Tuesday, April 24, 2012

Water in Manifold - Doh!

Photo taken after I had bailed out quite
a lot of the water
24 April 2012: I am really troubled by a new problem. Having solved the leaks up top, I wanted to just check that the underground manifold wasn't leaking, so I lifted the manhole cover over the manifold. I was dreading finding some green or blue liquid in there, revealing that there might be a leak of glycol. There wasn't any green or blue, but there was about half a meter of clear rainwater in there.
    The manifold manhole is a watertight concrete box, and unfortunately, there is a slight tendency in the tarmac at the surface to run water towards the lid, and the lid is not water proof. I never inspected it until recently, and found it damp but not swimming in water. The weather was dry. I now understand why the insulation in there was so soggy and deteriorated. We have now had a month of rainy weather (always happens after a hosepipe ban), and the manhole is half full of rainwater.
   If the pipes are immersed in water, all the effort of solar charging is wasted - the conductivity of water is so good that it will average the temperatures of up and the down flows very effectively, especially if running at slow pump speed. My earlier efforts to insulate these pipes against losses to the air are nothing compared with the rate of loss to standing water.

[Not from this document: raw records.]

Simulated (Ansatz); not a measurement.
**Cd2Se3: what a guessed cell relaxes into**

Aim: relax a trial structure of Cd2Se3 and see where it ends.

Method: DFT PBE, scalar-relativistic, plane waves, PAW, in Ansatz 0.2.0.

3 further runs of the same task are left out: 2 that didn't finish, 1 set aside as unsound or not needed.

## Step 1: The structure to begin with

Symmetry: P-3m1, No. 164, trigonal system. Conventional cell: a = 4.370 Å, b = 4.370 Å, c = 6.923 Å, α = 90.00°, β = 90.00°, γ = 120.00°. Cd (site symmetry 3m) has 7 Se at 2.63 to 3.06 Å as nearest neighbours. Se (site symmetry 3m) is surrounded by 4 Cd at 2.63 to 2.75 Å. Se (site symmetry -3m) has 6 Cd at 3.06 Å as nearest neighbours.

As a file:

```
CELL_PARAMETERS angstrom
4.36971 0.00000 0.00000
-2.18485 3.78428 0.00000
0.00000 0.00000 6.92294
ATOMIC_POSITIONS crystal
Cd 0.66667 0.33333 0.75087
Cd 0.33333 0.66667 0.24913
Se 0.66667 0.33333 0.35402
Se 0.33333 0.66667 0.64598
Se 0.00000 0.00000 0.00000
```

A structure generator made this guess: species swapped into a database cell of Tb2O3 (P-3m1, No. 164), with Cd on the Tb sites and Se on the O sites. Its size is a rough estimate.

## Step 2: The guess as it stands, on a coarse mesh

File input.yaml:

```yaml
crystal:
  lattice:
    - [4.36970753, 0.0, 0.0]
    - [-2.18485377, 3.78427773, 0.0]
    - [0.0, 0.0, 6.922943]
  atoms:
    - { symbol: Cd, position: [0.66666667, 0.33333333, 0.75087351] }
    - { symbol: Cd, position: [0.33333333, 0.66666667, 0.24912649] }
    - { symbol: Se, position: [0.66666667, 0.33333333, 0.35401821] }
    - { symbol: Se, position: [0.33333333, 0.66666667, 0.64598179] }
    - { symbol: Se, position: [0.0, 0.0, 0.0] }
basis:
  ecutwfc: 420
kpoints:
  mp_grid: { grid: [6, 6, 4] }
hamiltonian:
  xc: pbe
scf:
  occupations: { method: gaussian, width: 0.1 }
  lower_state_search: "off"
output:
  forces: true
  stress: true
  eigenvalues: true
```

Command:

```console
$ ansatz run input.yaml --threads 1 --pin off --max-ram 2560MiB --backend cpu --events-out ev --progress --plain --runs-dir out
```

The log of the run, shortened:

I seem to have three choices here, and I could use all, or two of these.
  1. Get a core drill and make a drainage hole in the base, although I am worried that with the dense soil that the house is built on, the effect of a soak away will be pretty poor.
  2. Protect the lid from accepting water by sealing the edge of the lid somehow - rubber strip, sealant, clay puddling etc. The tarmac contours around the lid are apparent while bailing, so that much of the water thrown out tries to drift back.
  3. Install a hand pump, so that the manifold can be inspected monthly, and bailed out with a suction pump. I can't install an automatic pump, as there is no way to lead wiring into the manhole.